The pre-proprecessing method is identical to the one used in HEP.TrkX project (Farrell et al. 2018), except the pT restriction, which is used to reduce total number of particles in an event. This is done intentionally in order to compare our results with the classical equivalent model.

3 The hybrid quantum-classical graph neural network model

A graph neural network (GNN) is a Neural Network model that acts on features of the graph, such as nodes, edges or global features (Veličković et al. 2018). GNNs have shown great success in many occasions for node and graph classification and link prediction (Wu et al. 2021c). Their success led to applications in High Energy Physics for many problems such as track and particle flow construction (Farrell et al. 2018; Ju et al. 2020; Shlomi et al. 2021; Biscarat et al. 2021; Pata et al. 2021). This situation attracted the interest of the Quantum Machine Learning community to develop quantum graph neural networks for different applications (Verdon et al. 2019; Chen et al. 2021).

The hybrid quantum-classical graph neural network (QGNN) model that we propose takes a graph as the input and returns a probability as the output for all edges of the initial graph. The QGNN builds up an attention passing graph neural network model proposed by Veličković et al. (2018), following the same strategy as the HEP.TrkX project of Farrell et al. (2018). In contrast to the classical GNN approach, we add a Quantum Neural Network (QNN) layer to Multi Layer Perceptrons (MLP).

The QGNN consists of 3 parts. The first one is the Input Network, whose task is to increase the dimension of the input data. It takes the spatial coordinate information (e.g. 3 cylindrical coordinates) and passes them through a single fully connected Neural Network layer with sigmoid activation and an output size corresponding to the hidden dimension size (ND). Then, these new data points are concatenated (⊕) to form the initial node feature vector, where .

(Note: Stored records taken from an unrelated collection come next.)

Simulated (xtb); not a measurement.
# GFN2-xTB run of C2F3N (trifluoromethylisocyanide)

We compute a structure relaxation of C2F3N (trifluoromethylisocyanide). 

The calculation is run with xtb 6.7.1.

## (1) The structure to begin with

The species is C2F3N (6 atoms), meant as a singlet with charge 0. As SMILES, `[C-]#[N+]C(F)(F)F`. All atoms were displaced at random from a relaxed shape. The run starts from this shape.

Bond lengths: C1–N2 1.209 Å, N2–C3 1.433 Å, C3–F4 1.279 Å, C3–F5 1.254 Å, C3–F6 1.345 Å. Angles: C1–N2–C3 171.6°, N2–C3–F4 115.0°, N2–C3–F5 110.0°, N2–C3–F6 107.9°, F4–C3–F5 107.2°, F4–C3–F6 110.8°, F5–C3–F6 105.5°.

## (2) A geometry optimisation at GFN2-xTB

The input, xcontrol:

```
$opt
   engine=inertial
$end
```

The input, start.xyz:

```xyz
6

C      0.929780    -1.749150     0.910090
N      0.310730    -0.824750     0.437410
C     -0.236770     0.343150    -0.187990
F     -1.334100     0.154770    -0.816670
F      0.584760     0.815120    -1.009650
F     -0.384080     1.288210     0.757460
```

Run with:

$$ v = x \oplus \phi_{FC}(x) $$
(6)

As a next step, the node feature vector is fed to Edge and Node Networks, which process the graph iteratively in order to obtain a final edge probability value (e) for each of the edges. During this process, the same Edge and Node Network is sequentially executed for a predetermined number of iterations (NI) times and finally the same Edge Network is used one more time to obtain final edge probabilities (\(e \in [0,1]^{N_{E}} \)). This pipeline is summarized with a simple drawing in Fig. 5.

Fig. 5
figure 5

Schematic of the QGNN architecture. The pre-processed graph is fed to an Input Network, which increases the dimension of the node features. Then, the graph’s features are updated with the Edge and Node Networks iteratively, number of iterations (NI) times. Finally, the same Edge Network is used one more time to extract the edge features of the graph that predicts the track segments. There is only one Edge Network in the pipeline, two Edge Networks are drawn only for visual purposes. The pipeline is adapted from Farrell et al. (2018)

3.1 The Edge Network

The Edge Network takes pairs of nodes into account and returns the probability for those two nodes to be connected. Initially, the connectivity of each pair of nodes is given by the connectivity matrices Ri and Ro. Using these matrices, node feature vectors bo and bi of all initially connected edges, or so called doublets (bobi), are obtained.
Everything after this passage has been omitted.